An early member of the elite stable of The World At One under Andrew Boyle and William Hardcastle, he deployed wide learning (lightly), acute journalism and a beautiful baritone voice from the presenter's chair of The World At One, PM, and The World This Weekend, from the 1970s to the early Nineties.

A scholarship boy from Bolton School, he read French and Russian at Magdalen College, Oxford. After "bobbing about in a boat on the Baltic", listening in to Soviet radio traffic during National Service, he joined the BBC's Russian Service and was banned from entering the Soviet Union as an alleged former spy. He was to overcome that calumny later in his career.

In 1968 he joined mainstream radio journalism and soon made his mark, particularly in The World This Weekend, where he thrived by interviewing politicians reflectively, even ruminatively, years before the political interview had become a commonplace of weekend broadcasting.

At first meeting his guests were often surprised to see that the owner of the big beautiful voice was a small scruffy man, and Gordon Clough exuded a vulnerability that made some of the most unlikely people want to protect him.

Summoned to Chequers to interview the Prime Minister in the early-Eighties, Clough was stunned to see Mrs Thatcher tapping the vacant space on the sofa beside her and saying: "Come Gordon, sit by me" - and honouring him with a stiff whisky when the interview was over.

By the late 1980s the pathfinding World At One tradition had long become orthodoxy and this was probably enough for Clough to begin to tire of the presenter's chair. He started to grumble that too many programmes were chasing the same political story too hard and too long; the variety of life was being lost.

It was then that he made his providential self-discovery. Already a writer of some of the most eloquent - and the longest - sentences since Gibbon, he became a wonderful reporter in his mid-fifties.

His opportunity was the Gorbachev revolution. Unbanned, he returned to the crumbling Soviet Union to make four of the finest series of documentary journalism the BBC produced at the time, Revolution Without Shots (1987), The Indissoluble Union (1989), Death of a Superpower (1991) and Ashes of Empire (1991); he also won two Sony awards. With his fluent Russian Clough caught history on the wing, capturing the very essence of the break- up of the Soviet system as it happened, from the top of society to the bottom. The honours list of Soviet reformers around Gorbachev - Aganbegyan, Yavlitsky, Kagarlitsky and Sobchak - was rolled out on to Radio 4, while Clough was the first westerner seen by many a Soviet peasant in the steppes from the Volga to the Aral Sea.

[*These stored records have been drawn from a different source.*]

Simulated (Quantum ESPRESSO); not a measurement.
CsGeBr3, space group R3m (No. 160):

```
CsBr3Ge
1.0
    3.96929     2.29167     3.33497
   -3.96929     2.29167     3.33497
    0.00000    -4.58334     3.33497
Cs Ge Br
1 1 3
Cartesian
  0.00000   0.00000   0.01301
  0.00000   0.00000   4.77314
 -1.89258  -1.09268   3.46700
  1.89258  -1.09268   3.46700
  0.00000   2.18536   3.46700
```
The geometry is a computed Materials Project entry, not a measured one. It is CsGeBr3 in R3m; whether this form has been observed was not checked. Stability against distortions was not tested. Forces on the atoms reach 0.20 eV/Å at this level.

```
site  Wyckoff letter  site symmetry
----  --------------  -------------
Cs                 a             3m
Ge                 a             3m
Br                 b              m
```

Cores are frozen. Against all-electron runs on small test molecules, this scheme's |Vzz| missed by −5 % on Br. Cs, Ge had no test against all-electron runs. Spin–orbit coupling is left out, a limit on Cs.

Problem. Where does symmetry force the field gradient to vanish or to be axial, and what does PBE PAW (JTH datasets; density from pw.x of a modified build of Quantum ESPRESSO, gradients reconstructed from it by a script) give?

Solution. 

Clough also covered South Africa months after Mandela's release and for a season he presented Europhile, Radio 4's European affairs magazine. But although his audience didn't suspect it, his strength and stamina were flagging and the Indian summer of his reporting life ended in 1994.

But there remained Round Britain Quiz. Clough was a lover and custodian of the language and never was it in safer hands. He indulged it as chairman and compiler of the questions of the donnish radio panel game almost up to his death.

Gordon Clough would not have apologised for spending virtually his whole career in the BBC, which he loved beneath only the thinnest journalist's carapace. And it is with no less than love that his many friends in the BBC and its audiences will remember him.

After a divorce from his wife Carolyn in 1991, he remarried her and died at home. She, three daughters and a son survive him.Arthur Gordon Clough, radio journalist: born Salford, Lancashire 26 August 1934; married 1959 Carolyn Stafford (one son, three daughters); died London 6 April 1996.